Automatic Instantiation Detection¶
The compiler automatically detects which generic instantiations are needed from call sites:
fn largest<T>(T a, T b) T:
if (a > b):
return Result.Ok(a)
return Result.Ok(b)
fn main() i32:
# Compiler generates largest() for i32 and for f64
let i32 mi = largest(3, 9).realise(0)
let f64 mf = largest(2.5, 1.5).realise(0.0)
println("{mi} {mf}")
return Result.Ok(0)
Multi-Pass Compilation¶
- Pass 1.5: Collect generic instantiations from call sites
- Pass 1.6: Monomorphize generic types to concrete types
- Pass 1.7: Type resolution with concrete types
- Pass 2: Type validation on specialized code
Code Size Implications¶
Each unique instantiation generates separate code:
let Box<i32> b1 = Box(value: 1) # Box<i32> code
let Box<i64> b2 = Box(value: 2) # Box<i64> code
let Box<string> b3 = Box(value: "3") # Box<string> code
Best practices: - Limit the number of distinct instantiations when possible - Use LLVM optimizations (O2/O3) to deduplicate similar code - Profile code size if binary size is critical
Generic Constraints¶
Sushi supports perk constraints on generic functions through the perks system. (Perk constraints on generic structs and enums are not yet available.)
Function Constraints¶
perk Hashable:
fn hash() u64
fn compute_hash<T: Hashable>(T value) u64:
return Result.Ok(value.hash())
Multiple Constraints¶
Use + to require multiple perks. Perk methods return bare values, so they are called
without ??:
fn process<T: Hashable + Displayable>(T item) ~:
let u64 h = item.hash()
let string s = item.display()
println("Hash: {h}, Display: {s}")
return Result.Ok(~)
For more information on perks, see the Perks documentation.
Complete Example¶
Putting several pieces together — generic structs, a generic function, and a perk-constrained function:
perk Describable:
fn describe() string
struct Pair<T, U>:
T first
U second
struct Robot:
string name
extend Robot with Describable:
fn describe() string:
return "Robot {self.name}"
fn make_pair<T, U>(T first, U second) Pair<T, U>:
return Result.Ok(Pair(first: first, second: second))

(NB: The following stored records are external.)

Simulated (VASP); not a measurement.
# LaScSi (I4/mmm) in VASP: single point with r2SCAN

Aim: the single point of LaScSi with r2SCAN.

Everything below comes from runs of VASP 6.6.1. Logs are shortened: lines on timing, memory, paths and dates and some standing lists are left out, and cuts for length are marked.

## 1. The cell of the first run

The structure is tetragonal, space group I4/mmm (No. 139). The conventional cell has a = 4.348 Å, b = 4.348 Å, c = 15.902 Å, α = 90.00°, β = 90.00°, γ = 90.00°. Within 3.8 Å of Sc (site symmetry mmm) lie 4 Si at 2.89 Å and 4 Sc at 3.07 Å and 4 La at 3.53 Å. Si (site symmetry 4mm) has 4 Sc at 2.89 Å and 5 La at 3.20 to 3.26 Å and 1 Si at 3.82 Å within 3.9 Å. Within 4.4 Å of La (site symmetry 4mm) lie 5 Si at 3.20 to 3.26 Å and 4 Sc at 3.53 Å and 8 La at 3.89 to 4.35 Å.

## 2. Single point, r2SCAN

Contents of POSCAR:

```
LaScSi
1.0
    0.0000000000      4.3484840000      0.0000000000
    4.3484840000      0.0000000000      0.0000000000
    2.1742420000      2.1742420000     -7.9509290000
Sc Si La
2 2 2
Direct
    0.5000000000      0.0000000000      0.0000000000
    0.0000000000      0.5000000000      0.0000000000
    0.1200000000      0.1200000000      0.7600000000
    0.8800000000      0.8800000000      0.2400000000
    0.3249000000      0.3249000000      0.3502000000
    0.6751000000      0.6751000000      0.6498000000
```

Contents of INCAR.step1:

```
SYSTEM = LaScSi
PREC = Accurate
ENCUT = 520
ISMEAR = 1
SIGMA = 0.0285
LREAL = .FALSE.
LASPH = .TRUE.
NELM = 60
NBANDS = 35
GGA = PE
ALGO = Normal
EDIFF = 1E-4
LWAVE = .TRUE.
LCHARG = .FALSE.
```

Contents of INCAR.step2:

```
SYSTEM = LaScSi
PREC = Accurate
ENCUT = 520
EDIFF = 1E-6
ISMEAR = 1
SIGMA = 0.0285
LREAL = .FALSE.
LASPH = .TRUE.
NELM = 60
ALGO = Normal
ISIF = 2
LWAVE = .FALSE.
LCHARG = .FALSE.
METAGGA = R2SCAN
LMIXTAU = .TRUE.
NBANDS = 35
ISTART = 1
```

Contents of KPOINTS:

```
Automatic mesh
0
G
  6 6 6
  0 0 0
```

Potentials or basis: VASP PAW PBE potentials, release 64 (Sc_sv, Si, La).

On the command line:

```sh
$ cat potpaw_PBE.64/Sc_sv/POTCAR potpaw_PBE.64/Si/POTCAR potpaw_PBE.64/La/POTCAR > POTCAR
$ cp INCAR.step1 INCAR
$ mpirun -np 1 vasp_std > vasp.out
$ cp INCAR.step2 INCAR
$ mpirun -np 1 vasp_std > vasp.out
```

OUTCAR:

fn announce<T: Describable>(T item) ~:
println(item.describe())
return Result.Ok(~)
fn main() i32:
let Pair<i32, string> p = make_pair(42, "answer").realise(Pair(first: 0, second: ""))
println("Pair: {p.first}, {p.second}")
let Robot marvin = Robot(name: "Marvin")
announce(marvin)
# Nested generics in a List
let List<Pair<i32, string>> pairs = List.new()
pairs.push(Pair(first: 1, second: "one"))
pairs.push(Pair(first: 2, second: "two"))
println("Stored pairs: {pairs.len()}")
return Result.Ok(0)
Best Practices¶
1. Use Descriptive Type Parameters¶
# Good: clear intent
struct KeyValue<Key, Value>:
Key key
Value value
# Acceptable: single letter for simple cases
struct Box<T>:
T value
2. Provide Concrete Examples¶
# Document with concrete types
# Example: make_pair(42, "answer") returns Pair<i32, string>
fn make_pair<T, U>(T first, U second) Pair<T, U>:
return Result.Ok(Pair(first: first, second: second))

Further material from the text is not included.